9. Store location versus total product sales
# Group by Store_Location_City_Type and sum up the total sales
_revenue_x_location = _data_copy.groupby(["Store_Location_City_Type"], as_index=False)["Product_Store_Sales_Total"].sum()
colors = [plt.cm.Spectral(i / float(len(_revenue_x_location['Store_Location_City_Type']))) for i in range(len(_revenue_x_location['Store_Location_City_Type']))]
plt.figure(figsize=[8, 4])
squarify.plot(sizes=_revenue_x_location['Product_Store_Sales_Total'],
label=_revenue_x_location['Store_Location_City_Type'],
color=colors,
alpha=.8,
value=_revenue_x_location['Product_Store_Sales_Total'])
plt.title('Total revenue per store location')
plt.axis('off')
plt.show()
_revenue_x_location.sort_values(by='Product_Store_Sales_Total', ascending=False)

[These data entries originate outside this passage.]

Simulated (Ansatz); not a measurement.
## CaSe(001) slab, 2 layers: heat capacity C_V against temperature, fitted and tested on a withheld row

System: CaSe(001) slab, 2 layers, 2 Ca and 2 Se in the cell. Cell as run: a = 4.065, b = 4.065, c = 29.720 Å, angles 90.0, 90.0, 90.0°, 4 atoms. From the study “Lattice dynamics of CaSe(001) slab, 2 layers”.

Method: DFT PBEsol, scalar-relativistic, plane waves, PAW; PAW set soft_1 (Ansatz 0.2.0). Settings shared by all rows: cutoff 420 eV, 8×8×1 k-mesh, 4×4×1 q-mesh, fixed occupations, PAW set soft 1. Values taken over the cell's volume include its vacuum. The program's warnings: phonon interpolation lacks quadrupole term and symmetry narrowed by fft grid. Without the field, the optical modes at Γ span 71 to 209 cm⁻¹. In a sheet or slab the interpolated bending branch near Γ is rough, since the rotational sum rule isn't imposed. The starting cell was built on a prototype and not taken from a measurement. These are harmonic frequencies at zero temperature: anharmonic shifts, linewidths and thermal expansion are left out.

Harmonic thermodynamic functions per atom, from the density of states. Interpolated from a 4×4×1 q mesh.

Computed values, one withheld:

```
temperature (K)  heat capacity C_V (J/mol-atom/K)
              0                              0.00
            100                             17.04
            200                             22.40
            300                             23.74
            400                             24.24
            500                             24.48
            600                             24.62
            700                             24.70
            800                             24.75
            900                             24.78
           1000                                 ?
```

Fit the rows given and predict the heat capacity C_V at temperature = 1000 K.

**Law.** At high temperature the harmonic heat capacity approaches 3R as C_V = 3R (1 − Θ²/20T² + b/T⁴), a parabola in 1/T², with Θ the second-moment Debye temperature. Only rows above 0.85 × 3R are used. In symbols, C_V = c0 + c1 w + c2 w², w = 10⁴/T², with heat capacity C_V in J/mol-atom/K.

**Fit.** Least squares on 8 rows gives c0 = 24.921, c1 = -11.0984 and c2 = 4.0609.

| Store_Location_City_Type | Product_Store_Sales_Total | |
|---|---|---|
| 1 | Tier 2 | 21650696.61 |
| 0 | Tier 1 | 6673457.57 |
| 2 | Tier 3 | 2030909.72 |
Observations¶
- Tier 2 represents the location with the highest total sales per product, significantly surpassing both Tier 1 and Tier 3 locations.
10. Store type versus total product sales
# Group by Store_Type and sum up the total sales
_revenue_store_type = _data_copy.groupby(["Store_Type"], as_index=False)["Product_Store_Sales_Total"].sum()
colors = [plt.cm.Spectral(i / float(len(_revenue_store_type['Store_Type']))) for i in range(len(_revenue_store_type['Store_Type']))]
plt.figure(figsize=[8, 4])
squarify.plot(sizes=_revenue_store_type['Product_Store_Sales_Total'],
label=_revenue_store_type['Store_Type'],
color=colors,
alpha=.8,
value=_revenue_store_type['Product_Store_Sales_Total'])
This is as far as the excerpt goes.